Unbalanced disk usage - ES 2.1

On a 5 node cluster, the shards are balanced, but the disk space used is unbalanced. Checking the directories, I found that the shards are taking around 10 times the size of the shard on the disk.

//tickets_v2 2 p STARTED 1688677 30.5gb 10.14.23.210 Occulus
tickets_v2 2 r STARTED 1688677 28.9gb 10.14.66.191 Lila Cheney
tickets_v2 4 p STARTED 1690046 34.6gb 10.14.66.191 Lila Cheney
tickets_v2 4 r STARTED 1690046 30.1gb 10.14.17.10 Equinox
tickets_v2 1 r STARTED 1687292 26.9gb 10.14.23.210 Occulus
tickets_v2 1 p STARTED 1687292 30.1gb 10.14.23.34 Cowgirl
tickets_v2 3 p STARTED 1688535 31.3gb 10.14.65.216 Mastermind
tickets_v2 3 r STARTED 1688535 27.9gb 10.14.17.10 Equinox
tickets_v2 0 r STARTED 1688199 28.6gb 10.14.65.216 Mastermind
tickets_v2 0 p STARTED 1688198 30.2gb 10.14.23.34 Cowgirl

root@elasticsearch2:/data/elasticsearch/touch/nodes/0/indices/tickets_v2# du -sh *
299G 3
300G 4
8.0K _state

On the other node it is -

root@elasticsearch1:/data/elasticsearch/touch/nodes/0/indices/tickets_v2# du -sh *
28G 1
302G 2
8.0K _state
Why would this be? and any solutions to this ?

Elasticsearch only balances by shard count, not size.

That looks like a big difference. Are all nodes running exactly the same version?

Yes.. all are running the same version - 2.1.1

Based on the shard listing it looks like data is evenly distributed across the nodes as each node have 2 shards that are all similar in size.

Yes, would adding nodes and relocating them to the new one help ? or is it jus the movement of shards from the disk to the other node ?

Any other way you could see to alleviate this ?

Could it be something in 2.x? We have not seen this issue with 5.x

Would the merge api help here ?

What I see in newrelic plugin is that number of documents is same on all boxes.

What does GET /_nodes/stats/indices give?

Any place where I can paste the output ? Its too long

Put it in a gist and link to it here.

Here it is :

Based on that the data seems reasonably evenly distributed across the nodes.

Any suggestions to alleviate this? New node addition ? relocation of shards? or merge api ?

I am running out of ideas.

I do not see what the problem is. Distribution seems even across the nodes.

Any other clue why the disk usage would be bloated for any shard ? Do you think its an issue related to 2.x ?

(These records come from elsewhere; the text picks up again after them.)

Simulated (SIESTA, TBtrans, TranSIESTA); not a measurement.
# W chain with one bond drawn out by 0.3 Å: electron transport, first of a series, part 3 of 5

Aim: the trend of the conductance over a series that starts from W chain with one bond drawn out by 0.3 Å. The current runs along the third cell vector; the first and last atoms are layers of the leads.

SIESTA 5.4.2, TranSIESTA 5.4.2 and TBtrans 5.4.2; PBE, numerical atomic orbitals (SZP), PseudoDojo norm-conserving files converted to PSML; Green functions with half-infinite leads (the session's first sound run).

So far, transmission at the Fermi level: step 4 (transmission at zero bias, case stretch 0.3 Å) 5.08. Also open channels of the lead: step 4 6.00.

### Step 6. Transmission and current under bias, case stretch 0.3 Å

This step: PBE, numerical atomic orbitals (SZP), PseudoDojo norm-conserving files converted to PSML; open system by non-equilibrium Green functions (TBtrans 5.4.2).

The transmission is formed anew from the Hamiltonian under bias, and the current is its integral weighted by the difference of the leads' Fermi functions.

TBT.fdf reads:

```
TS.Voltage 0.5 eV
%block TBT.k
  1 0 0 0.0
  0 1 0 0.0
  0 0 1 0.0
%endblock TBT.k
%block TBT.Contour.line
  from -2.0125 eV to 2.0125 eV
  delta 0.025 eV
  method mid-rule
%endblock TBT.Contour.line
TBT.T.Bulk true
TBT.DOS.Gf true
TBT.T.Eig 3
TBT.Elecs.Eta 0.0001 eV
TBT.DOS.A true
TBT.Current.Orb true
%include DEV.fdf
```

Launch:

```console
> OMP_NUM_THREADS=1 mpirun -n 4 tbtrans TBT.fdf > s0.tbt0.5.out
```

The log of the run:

I do not know as I have not used version 2.x in quite some time. It may help if you can identify which types of files that make up the difference.

Hi @Christian_Dahlqvist,

I'm experiencing a similar issue in elasticsearch 6.2.3. The shard size is not equal across nodes.

The primary node shard is using 57.8gb of storage while the replicas are using 264.5gb.

In the graph below you can see the difference between the master and the replicas. This index contains only one shard.

image

elasticsearch.yml:

cluster.name: ${CLUSTER_NAME}
cluster.routing.allocation.awareness.attributes: aws_availability_zone
cloud.node.auto_attributes: true
plugin.mandatory: discovery-ec2,repository-s3
transport.tcp.compress: true
indices.queries.cache.size: 30%
indices.requests.cache.size: 20%
indices.memory.index_buffer_size: 20%
indices.memory.max_index_buffer_size: 512mb
action.auto_create_index: false
action.destructive_requires_name: true
node.master: ${ES_NODE_MASTER}
node.data: ${ES_NODE_DATA}
bootstrap.memory_lock: true
network.host: 0.0.0.0
http.cors.enabled: true
http.cors.allow-origin: '*'
discovery.zen.minimum_master_nodes: ${SPLIT_BRAIN_NODES}
discovery.ec2.tag.cluster: ${CLUSTER_NAME}
discovery.ec2.endpoint: ec2.${AWS_REGION}.amazonaws.com
discovery.zen.ping_timeout: 30s
discovery.zen.hosts_provider: ec2

In my case, even that is same :

I found the issue affecting me. Its the translog that is not being flushed.

root@elasticsearch1:/data/elasticsearch/touch/nodes/0/indices/tickets_v2/2# du -sh *
33G index
4.0K _state
282G translog

Related to this bug : https://github.com/elastic/elasticsearch/pull/15830

@Christian_Dahlqvist : Shall I flush it with (POST /tickets_v2/_flush) ? What will be its effect on the application? Would the other indices continue to serve ?